Ryan has been developing a tabletop roleplaying game, The Gun Belt for over three years. The game features alien and robot cowboys riding dinosaurs in an interstellar Wild West on a world with no wheels. It is currently in the process of playtesting. This blog explores the process he and his design partner, Ashley, have experienced during that time._

The Vacant and The Gun Belt

February marked the three-year anniversary of when I began developing my own tabletop role-playing game. If everything goes according to plans, The Gun Belt will see Kickstarter and publishing this year. It’s a game I’m incredibly proud of. It’s a game I believe is a lot of fun. It’s also completely not at all the game I set out to create.

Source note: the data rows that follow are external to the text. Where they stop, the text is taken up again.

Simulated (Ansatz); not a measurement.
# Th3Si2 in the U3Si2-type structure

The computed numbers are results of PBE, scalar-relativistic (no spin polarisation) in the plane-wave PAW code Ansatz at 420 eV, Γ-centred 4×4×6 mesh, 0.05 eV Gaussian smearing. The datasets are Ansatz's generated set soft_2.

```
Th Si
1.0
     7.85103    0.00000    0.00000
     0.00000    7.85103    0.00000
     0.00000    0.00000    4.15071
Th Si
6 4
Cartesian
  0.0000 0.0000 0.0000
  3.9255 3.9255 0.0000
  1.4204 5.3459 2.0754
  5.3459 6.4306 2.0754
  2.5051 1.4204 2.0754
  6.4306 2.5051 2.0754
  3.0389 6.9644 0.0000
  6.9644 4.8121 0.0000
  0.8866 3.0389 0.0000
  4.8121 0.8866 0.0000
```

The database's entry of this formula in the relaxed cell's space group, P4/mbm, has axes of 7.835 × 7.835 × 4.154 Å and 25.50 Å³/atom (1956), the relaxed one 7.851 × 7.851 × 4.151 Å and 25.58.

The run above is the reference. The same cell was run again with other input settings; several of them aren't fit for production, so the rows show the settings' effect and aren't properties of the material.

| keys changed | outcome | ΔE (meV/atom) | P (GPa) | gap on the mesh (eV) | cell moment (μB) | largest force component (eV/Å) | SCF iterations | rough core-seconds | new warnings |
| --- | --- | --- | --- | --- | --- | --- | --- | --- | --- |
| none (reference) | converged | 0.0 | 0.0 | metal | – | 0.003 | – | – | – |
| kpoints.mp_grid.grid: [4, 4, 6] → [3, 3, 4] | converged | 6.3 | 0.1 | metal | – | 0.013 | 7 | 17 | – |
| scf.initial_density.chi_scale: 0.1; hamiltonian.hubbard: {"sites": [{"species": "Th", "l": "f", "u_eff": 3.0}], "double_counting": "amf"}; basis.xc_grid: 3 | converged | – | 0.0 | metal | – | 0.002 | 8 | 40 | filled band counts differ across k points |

My journey to The Gun Belt began in 2015, after I wrote On A Roll: Level Up Your RPG, a book focusing on helping gamers become better players and better storytellers. The process of writing that book had the side effect of making me fall in love with game theory. As I learned more and more about how and why games work, it quickly became clear that I wanted to make my own.

I realized early on that I needed a partner. Like most gamers, I have an ego that really made me want to make the game completely on my own, but unlike most gamers, I am aware of it and knew that having a partner created accountability. By having a partner, I was ensuring that my game would actually happen instead of being the thing I just always talk about at Denny’s after game each weekend.

My initial partner was my friend Rob. Rob and I have been creative collaborators on all kinds of projects for more than two decades. We work well together and our creative contributions compliment one another’s. Within just a few days, we had early concepts for a game called, The Vacant. It moved very quickly, inspiring concept sketches and outlines that really affirmed our ideas. The project had legs.

About three months in, we realized that we needed to slow down our creative momentum and focus instead on locking down initial mechanics. The core mechanic of a game should compliment the universe and feel of the game – FATE works wonderful for a collaborative experience but works less well for a tactical mass combat driven game, for example.

We began looking at open game license (OGL) systems because the story, genre and universe were more important to us creatively than developing our own dice system. Rob’s passion wasn’t in mechanics and, in fact, he even admitted he was out of his element. The more I researched and presented mechanics, the more he was overwhelmed and unable to help. Making matters worse, this was a decision I didn’t feel I was equipped to make on my own. Over the next few months, The Vacant slowed, stalled and then languished.

By the summer of 2016, I found myself mentioning to another friend, Ashley, about how I was struggling to get The Vacant off the ground. He laughed, and said he understood because he had always wanted to make a game as well, but never felt he had a partner to keep him going. I asked him what sort of game he wanted to make, and he answered that he always wanted to do a pulp space western with robot and alien cowboys. I laughed, and told him that I had been thinking a lot about figuring out how to do a game about cowboys riding dinosaurs instead of horses.

In that moment, The Gun Belt was born – alien and robot cowboys riding dinosaurs in the interstellar wild west. The Gun Belt is now mostly written, with mechanics and original art that I love. The Vacant is something I'll come back to one day, but for now, I'm making The Gun Belt.

It wasn’t the game I thought I was going to be making when I began. The very first step I took toward making my first game was to skip it and start make my second game. That’s the amazing thing about the creative journey – game development is often as frustrating as it is fascinating. If you’re flexible and open, you may discover wonderful new ideas and unexpected new collaborators.

I did.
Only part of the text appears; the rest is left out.